When I stroll through Borders – the French brothel of major bookstore chains – the paperbacks just don't give me any "feeling." The air I find in modern booksellers, is that the product gives off a foreboding pheromone.
When I browse through a book anymore, I sense that writers don't write for readers – they write to placate themselves, to secure some kind of symbolic ownership of a topic – to establish a documented expertise, that they can claim later on for a speaking fee.
Yeah, maybe I'd do it too, but not always.
A time ago I was approached by an aspiring author, to create illustrations for his still unpublished book. His idea was that my illustrations would help the book "turn the corner" in the hunt for a publishing deal. I wondered, and I think I actually asked him politely, that if the text was lacking, how would drawings based on those inadequate words improve them?
The more I over-analyzed it, the more it seemed like a whirling dervish of negativity. The guy was basically, indirectly, admitting his work is substandard, in the assumtion that the readers to whom he intends to peddle his underbaked drivel are gullible simps who'll never question its alleged integrity – if it's illustrated. He's hoping they'll see the pretty pictures, and think they've actually read something. In short, he didn't write a book to be read – he wrote a book to be bought.
He wasn't after a reputation as an author, good or bad. He wanted his fifteen minutes of fame on the talkshow circuit. And of course, lots and lots of money – enough to keep him from having to get a real job, until his next bigass idea for another ripoff.
Must be nice work if you can get it.
Unfortunately today's bookstores are ripe with these "authors" who aren't necessarily sating any cosmic urge to write and be read, but who've wrangled a book deal in a quest to finance a third home and a bigger SUV.
And in that bald pursuit of wealth, they're perfectly willing to undermine your perceptions (much like certain politicians I could name), and even empty the pockets of certain readers with disturbed, under-researched content. "The Secret," anyone?
As for the fans of this pabulum, the same people who gobble up these lukewarm distillations would probably be outraged if they discovered their cigs and lattés were somehow as deluded. "The Shack" ought to have a half-moon carved in the door – what you'll find inside amounts to as much.
Maybe it's always been that way, and I am vainly clutching the naiveté of my youth out of spite.
Sure, I think Writers have the right to make a living from their words, if their words are worthy of that reward.
But like the legal definition of abuse, judgment hinges on effect, not intent. That's why a hardbound book called "Bad Things" with only 50 pages, and a single incomplete sentence – in large type – per page (#5. Head lice.), can ask a $20 cover price, and make a million dollars for some non-writer.
The talent is in coddling network connections, rather than words on a page. I often refer to these books as "the big junkpile."

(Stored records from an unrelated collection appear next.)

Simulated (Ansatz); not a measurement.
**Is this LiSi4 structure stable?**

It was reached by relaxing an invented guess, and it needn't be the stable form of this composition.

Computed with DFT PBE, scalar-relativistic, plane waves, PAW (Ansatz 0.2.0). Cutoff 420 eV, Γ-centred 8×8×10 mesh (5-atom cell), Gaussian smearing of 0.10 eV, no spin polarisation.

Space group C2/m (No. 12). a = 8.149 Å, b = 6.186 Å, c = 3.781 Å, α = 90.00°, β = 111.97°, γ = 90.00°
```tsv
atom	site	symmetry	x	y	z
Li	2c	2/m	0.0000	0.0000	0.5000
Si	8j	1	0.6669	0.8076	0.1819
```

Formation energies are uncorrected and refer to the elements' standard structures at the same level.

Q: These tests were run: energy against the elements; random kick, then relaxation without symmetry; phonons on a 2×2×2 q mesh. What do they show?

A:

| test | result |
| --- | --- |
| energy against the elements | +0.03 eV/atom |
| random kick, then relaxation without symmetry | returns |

Also appropriate is my word, "copromage." The worship of shit.
That same author who wanted his book illustrated, posed a little question to me, to shore up his intellectual veneer: "You know the difference between a writer and an author," he asked?
A Writer writes for someone else who selects the topic and takes the credit – an Author works for himself, and writes about topics of his own choosing. Okay...
I had a comeback for him: A writer gets paid, usually because he's proven he writes well – while anyone with a pen or a keyboard can call themselves an author, whether they make a dime or not. (And "blogging" didn't even exist yet. O, what an asshole was I!)
That didn't improve my chances of getting hired by this guy, but by the time he began power-quoting himself, my mind was made up that I didn't want his partnership anyway. I went on being an arrogant prick with empty pockets. He probably got a book deal somewhere, and bought a Lexus. I don't remember his name anymore.
But it isn't only books and writers that have changed. Readers have changed too. I marvel at the new age of endless digital text, and those who sit in coffeeshops and stare at column-less waves of words on computer screens. It's a trancelike intensity that I admit I just don't get. I wonder how their inner circuitry processes all that data – if indeed they are "processing" anything. Gen-Wikipedia has added wider access and a deeper saturation point to our information age, but not necessarily improved accuracy.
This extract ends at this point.